ONE RARELY sees completely integrated films, works whose every element contributes to a single expression. Few directors reach the maturity and control necessary to such a work. Sorrows of Satan (1927) finds Griffith once more transcending himself, leaving behind the formal means by which he ordered his earlier dramas for a simpler, more direct style. Sorrows is so unified that its mood and meaning can be assigned to no single aspect of that style.

The quality of ideality that informs every action depends on the film's even pace-but also on its soft lighting, its gentle depth, its unity of space within the frame. All these devices contribute to the unity and flow of the action. This total integration, though it lasts through the film, does not remove emotional intensity from the ongoing action. It rather lets every incident and every gesture assume tremendous weight for no formal structure opposes the actions within the frame.

The film's every turn and nuance is heightened, given immediate meaning for the character involved, as much by its understated acting as by its simple shooting style. Carol Dempster has come far from the frolics she and Lillian Gish gave Griffith's films of the earlier twenties. And Adolphe Menjou, as Satan, is the model of restraint. For him a grimace or devilish leer would be an unspeakable faux pas. But Griffith, far from leaving him a polished gentleman without depth of character, makes his slightest gestures personally significant. Menjou is eating dinner with Ricardo Cortez in the grandest of opulent restaurants. The conversation takes an odd tack. Menjou pivots his head slightly, and Griffith cuts away to a bevy of side-lit dancing girls, the floor show, advancing and twisting. This cut, inexplicable if one tries to find in it some definite comment on Menjou's character greatly enlarges the weight of his gesture, draining a world from a hint of sentiment. And Griffith cuts not on the formal qualities of the two shots, or on their content, but on the ideal power that runs through the action of both.

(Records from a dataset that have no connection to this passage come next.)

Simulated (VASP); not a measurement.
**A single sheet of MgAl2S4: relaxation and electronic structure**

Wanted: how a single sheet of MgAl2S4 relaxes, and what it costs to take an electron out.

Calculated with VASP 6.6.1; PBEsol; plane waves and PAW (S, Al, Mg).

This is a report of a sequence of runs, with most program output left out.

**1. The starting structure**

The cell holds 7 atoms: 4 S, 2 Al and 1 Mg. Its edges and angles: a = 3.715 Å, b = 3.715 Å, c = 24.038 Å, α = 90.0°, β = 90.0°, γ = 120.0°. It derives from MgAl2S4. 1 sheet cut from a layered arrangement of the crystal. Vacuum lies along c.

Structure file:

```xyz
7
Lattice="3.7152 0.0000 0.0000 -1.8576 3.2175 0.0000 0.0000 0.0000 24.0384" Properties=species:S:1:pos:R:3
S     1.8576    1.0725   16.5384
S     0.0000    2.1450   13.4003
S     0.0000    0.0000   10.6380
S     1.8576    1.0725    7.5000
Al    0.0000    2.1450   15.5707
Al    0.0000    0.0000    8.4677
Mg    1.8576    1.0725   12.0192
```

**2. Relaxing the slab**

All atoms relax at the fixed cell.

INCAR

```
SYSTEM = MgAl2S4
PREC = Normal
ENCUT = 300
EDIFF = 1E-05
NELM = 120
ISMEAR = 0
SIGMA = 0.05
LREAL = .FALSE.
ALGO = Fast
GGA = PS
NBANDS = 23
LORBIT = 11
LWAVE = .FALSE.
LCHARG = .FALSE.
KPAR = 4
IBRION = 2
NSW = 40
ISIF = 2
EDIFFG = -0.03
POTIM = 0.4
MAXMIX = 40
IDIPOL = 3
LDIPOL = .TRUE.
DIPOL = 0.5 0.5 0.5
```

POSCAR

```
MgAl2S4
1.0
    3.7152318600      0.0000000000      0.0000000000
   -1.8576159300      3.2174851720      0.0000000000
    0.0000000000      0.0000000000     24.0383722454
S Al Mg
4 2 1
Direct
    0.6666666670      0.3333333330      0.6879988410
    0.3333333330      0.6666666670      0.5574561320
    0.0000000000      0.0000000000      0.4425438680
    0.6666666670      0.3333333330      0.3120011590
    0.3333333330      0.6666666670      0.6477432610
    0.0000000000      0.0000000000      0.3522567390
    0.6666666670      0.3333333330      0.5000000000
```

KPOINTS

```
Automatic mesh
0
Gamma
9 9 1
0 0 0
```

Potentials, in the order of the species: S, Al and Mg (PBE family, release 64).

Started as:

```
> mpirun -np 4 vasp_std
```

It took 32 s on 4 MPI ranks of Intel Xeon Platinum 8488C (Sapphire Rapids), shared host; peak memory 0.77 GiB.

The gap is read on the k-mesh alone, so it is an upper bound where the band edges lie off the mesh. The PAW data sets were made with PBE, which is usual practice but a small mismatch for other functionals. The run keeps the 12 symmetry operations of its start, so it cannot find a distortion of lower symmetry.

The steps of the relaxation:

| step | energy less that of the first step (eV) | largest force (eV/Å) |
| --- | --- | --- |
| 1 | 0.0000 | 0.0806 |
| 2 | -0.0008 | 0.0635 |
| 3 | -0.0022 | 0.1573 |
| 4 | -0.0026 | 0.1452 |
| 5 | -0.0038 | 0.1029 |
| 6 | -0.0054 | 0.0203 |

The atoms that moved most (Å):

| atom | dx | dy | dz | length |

The action of the whole film is so restrained that secondary characters are almost completely absent; Sorrows is simply about the emotional progress of two people. Nevertheless the rare actions of people other than the principals illuminate the situation of the principals without seeming to be bits of business Griffith picked to reveal the central relation of the film. After Cortez has bought his wife-to-be a cup and saucer they stand outside a pawnshop, facing the camera, admiring the cup. A woman comes up to them, takes a look at it, and passes off to one side. We never see her face: her action is ambiguous, it is not expressly directed to the characters we know. But her action brings out their wedding-purchase and what it means to them.

GRIFFITH'S restraint, simplicity, and economy of means pay off in increased dramatic force for every action. There's less detail, but it's all out front, working directly on us. His control of secondary incidents is complete: one gasps when a man with dark glasses simply appears at Cortez's wedding and stands in front of Dempster. Our terror increases when in close-ups, her face is partly blocked by the edge of his sleeve.

In such terror we recognize the power of each simple detail, the seriousness of all the beautiful things happening before our eyes. Sorrows is no sweet moralistic drama. The moral unity it maintains is the most complex of artistic attitudes. Satan, for example, is no villain. Indeed, Griffith discarded villains after America (1924). The men who rob the hero and heroine of Isn't Life Wonderful are driven to their crime by hunger and, like the two leads, by marital love. They are as human, as noble, as anyone else. Satan goes through more intense emotional crises even than the deserted sweetheart of Sorrows. A true union of Angel and Man, he epitomizes the ideality present in the moral experience of all the characters, an ideality extending even through their wrongest acts.

The complexity of Sorrows' sustained mood and action seems at first to be betrayed by its ending. Cortez, pursued by the shadow of Satan, flees to his true love. One thinks this is a cheap trick to get them back together and achieve a happy ending. It substitutes the crudest of cardboard religious symbolism for serious moral change. But the really cheap ending would have had Cortez repent and return of his own will. Force is required to return this malcontent to the women who loves him.

As we see him in the arms of his old sweetheart, glancing terrified over his shoulder at the advancing shadow, we regret that he ever strayed from her side. For an instant the distinction between right and wrong is enforced amidst a world where all actions are beautiful. We, too, momentarily renounce that perverse attraction to the beauty of orgies and opulent settings that leads to sin.